The state is based on religious edicts and the punishments although barbaric to us westerners are quite acceptable to many muslims as they are acceptable according to their religious texts, in some cases, recommended.
With this in mind, when the US as a state attack a Muslim state such as Iraq or aids another state attack fellow muslims, the boundary between state action and an action against their religion is very feint.

The hardliners use this motivation to fire up the more fundamentally minded muslims into action agains the west and its allies.

When a very large religious body feels that it is being attacked AS A RELIGION and by virtue of it's beliefs, feels that it should retaliate not as a state but as a religious movement the typical westerner is very surprised and thus we see a move back towards the more right-wing christian religious bodies. Not due to a resurgence in belief in a Christ, but to identify with a body that is not muslim and that they feel is being attacked. It is hard for the westerner to understand that a religious body wants to attack a state. They feel that a religiously based attack is focussed on their religion.

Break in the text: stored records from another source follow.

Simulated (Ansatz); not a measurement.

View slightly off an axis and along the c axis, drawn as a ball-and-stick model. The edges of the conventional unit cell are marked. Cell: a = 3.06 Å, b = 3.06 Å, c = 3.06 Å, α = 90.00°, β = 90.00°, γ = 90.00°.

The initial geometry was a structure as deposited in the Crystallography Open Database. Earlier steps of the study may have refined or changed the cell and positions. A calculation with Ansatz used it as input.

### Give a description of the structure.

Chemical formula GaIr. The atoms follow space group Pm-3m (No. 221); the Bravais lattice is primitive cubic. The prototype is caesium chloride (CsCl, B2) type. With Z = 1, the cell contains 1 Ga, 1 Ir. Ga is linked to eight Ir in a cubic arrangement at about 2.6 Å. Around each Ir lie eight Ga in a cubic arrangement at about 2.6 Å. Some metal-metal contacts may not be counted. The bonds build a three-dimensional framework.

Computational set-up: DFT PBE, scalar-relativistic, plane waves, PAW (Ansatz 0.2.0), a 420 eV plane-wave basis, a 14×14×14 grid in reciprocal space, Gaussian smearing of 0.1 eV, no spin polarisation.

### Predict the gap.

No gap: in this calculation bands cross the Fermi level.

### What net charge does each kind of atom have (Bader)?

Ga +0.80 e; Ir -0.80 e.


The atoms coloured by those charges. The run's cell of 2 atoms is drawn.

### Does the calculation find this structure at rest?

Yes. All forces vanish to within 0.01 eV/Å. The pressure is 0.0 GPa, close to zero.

Thus I feel that the lack of understanding on both sides makes them feel that war is inevitable. Just as in many christian debates that rage through western society like abortion, homosexuality and creationism there seems to the common man that there is NO solution, how can two separate religions NOT fight when they are so different?

I don't think it's as much a right-wing mindset as much as a total misreading of the others' motivation, customs and beliefs.